There are few better examples of the perfect American time capsule than Hot Wheels diecast models.
Today, almost 60 years after the first run of Hot Wheels (ten cars in total – can you name ‘em?), they continue to produce both current models and classics from years gone by.
If you want to know what was popular, what was sought after back in 1975, just look at the Hot Wheels models produced from that year; yes, a variation of the VW Beetle was one of them.
Today, Hot Wheels models, for better or for worse, have grown far past being toys of fancy for young ‘uns, and have developed a collector following to rival that of sports cards. Indeed, you’ll often see tables at trading card conventions that sell select rare Hot Wheels models (often of the “Treasure Hunt” or “Super Treasure Hunt” variety) right alongside Mickey Mantle and Wayne Gretzky rookie cards.
Collectors are aging, so Hot Wheels has decided to help them rediscover their youth with the Hot Wheels Retro Entertainment Series (HWRE).
HWRE features replicas of vehicles from the most popular Movies and TV Shows from any given era. There’s special packaging, more advanced paint jobs and rubber tires (“Real Riders,” in Hot Wheels–speak).
The available cars ranged from the obvious, such as the Ghostbusters ECTO-1 or Herbie from The Love Bug, to the more eclectic: Rick Simon’s Dodge Power Wagon from Simon & Simon or, more recently, the modelling team’s Ford Bronco from Zoolander.
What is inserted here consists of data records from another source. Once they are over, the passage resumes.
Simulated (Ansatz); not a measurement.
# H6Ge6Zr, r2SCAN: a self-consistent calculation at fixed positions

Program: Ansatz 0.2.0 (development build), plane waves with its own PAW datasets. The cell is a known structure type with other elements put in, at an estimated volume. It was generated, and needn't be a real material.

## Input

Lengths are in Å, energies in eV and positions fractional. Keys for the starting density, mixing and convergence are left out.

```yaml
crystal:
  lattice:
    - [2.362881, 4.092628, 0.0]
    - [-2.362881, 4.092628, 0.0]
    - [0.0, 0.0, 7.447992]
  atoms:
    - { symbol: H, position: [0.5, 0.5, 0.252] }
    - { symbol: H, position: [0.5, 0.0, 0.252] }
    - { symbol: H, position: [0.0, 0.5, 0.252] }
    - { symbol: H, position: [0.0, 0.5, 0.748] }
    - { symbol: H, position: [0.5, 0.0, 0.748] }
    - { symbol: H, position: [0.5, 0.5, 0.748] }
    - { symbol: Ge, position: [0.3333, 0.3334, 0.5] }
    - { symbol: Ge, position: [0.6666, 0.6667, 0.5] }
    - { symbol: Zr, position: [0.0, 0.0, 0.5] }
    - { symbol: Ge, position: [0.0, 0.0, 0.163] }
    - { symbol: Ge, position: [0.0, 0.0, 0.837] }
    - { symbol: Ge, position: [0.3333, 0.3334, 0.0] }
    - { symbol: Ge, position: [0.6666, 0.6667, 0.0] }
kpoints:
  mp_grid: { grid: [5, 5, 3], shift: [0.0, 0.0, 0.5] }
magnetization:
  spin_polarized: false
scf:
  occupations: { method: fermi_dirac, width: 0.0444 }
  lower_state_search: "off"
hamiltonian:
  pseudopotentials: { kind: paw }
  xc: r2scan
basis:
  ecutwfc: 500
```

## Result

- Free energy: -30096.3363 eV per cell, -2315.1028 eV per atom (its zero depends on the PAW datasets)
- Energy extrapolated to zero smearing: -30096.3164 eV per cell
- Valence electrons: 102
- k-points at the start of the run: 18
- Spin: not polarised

They’ve even done The Homer from The Simpsons, and Biff Tannen’s ’46 Ford from Back to the Future, complete with a 1:64-scale pile of cow dung.
There are, however, a whole slew of remakes that they haven’t built; what follows is a look at some of our favourites, as well as those we think they should get to producing, pronto.
What they’ve done
Knight Industries Three Thousand (K.I.T.T.) from Knight Rider
While they have done both K.I.T.T. and its foil, K.A.R.R., they’ve even gone the extra mile and recreated an “angry” K.I.T.T.: the Super Pursuit Mode version. It comes complete with raised front bumper and wing, and exposed air inlets. Doesn’t talk, though. Shame, that.
Still, you gotta’ love the blacked-out wheels, full metal base and period-correct California rear number plate, complete with “KNIGHT” spelled in yellow letters on a blue background.
2014 Ford Mustang GT from Need for Speed
Yeah, yeah, we know: this movie went like Fast and the Furious light, and while that could be what director (and former stuntman) Scott Waugh wanted, it ended up a half-baked CGI mess. It didn’t even work for car (and video game) crazies like me when I attended the sneak preview, and that’s a big problem when the cars are supposed to be the stars.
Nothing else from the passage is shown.